You may have noticed that the market isn’t off to a great start in 2016.
Okay, that’s putting it lightly.
Year to date, the S&P 500 is down about 10%. And it’s on pace for its worst January in history.
But if you’ve been listening to what my colleague Matthew Carr has to say, this should come as no surprise. January has plagued investors for much of the past decade - even as far back as the start of the new millennium.
Which begs the question... is now a good time to invest?
Our answer is simple: It depends on the sector.
This week’s chart looks at the price-to-earnings ratios (P/Es) of six sectors. As you can see, one sticks out above (or I should say below) the rest...
Banks.
The S&P 500 Banks Index has a P/E of 9.74. That’s well below other major sectors and the broader market.
This means investors are willing to pay $9.74 for every $1 of current earnings.
In comparison, the S&P 500’s current P/E is 16.41.
So, at today’s prices, banks are trading at a 40.65% discount to the S&P 500.
But even beyond having a lower P/E, there’s another reason banks should be on your radar...
Simply put, the results don’t match the trend.
You see, banks recently reported stronger-than-expected revenues and much better profits for the fourth quarter of 2015.
For full-year 2015, JPMorgan Chase (NYSE: N:JPM) delivered record net income of $24.4 billion. Bank of America (NYSE: N:BAC) produced its best profit since before the financial crisis - $15.9 billion. And Citigroup (NYSE: N:C) brought in $17.1 billion of profit, its best result since 2006.
Banks seem to have finally broken away from their past legal issues and fines. Yet, even with these strong results, shareholders continue to dump their bank stocks.
It would seem that the banks have simply gotten caught up in the general market sell-off...

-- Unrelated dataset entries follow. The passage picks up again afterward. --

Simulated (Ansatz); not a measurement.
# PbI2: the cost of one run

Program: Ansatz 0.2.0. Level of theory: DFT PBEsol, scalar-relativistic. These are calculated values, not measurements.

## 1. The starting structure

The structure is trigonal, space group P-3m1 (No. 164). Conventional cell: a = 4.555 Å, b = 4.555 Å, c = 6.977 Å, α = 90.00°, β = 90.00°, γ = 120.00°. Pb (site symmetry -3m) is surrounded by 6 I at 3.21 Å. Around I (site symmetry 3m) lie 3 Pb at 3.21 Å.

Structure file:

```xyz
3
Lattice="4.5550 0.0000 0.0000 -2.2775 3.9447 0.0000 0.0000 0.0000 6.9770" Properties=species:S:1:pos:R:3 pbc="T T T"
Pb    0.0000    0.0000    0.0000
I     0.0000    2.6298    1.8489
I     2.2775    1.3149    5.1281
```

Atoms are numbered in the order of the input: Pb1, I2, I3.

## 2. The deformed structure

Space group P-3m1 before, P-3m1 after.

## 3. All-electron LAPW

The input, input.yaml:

Which means bargain hunters can pick up shares at significantly discounted prices.
Of course, if you’re looking for a more diversified approach, you could always purchase the Financial Select Sector SPDR ETF (NYSE: N:XLF). This will give you exposure across the whole banking sector.
Just do it now, before the rest of the market figures out the true value of this industry.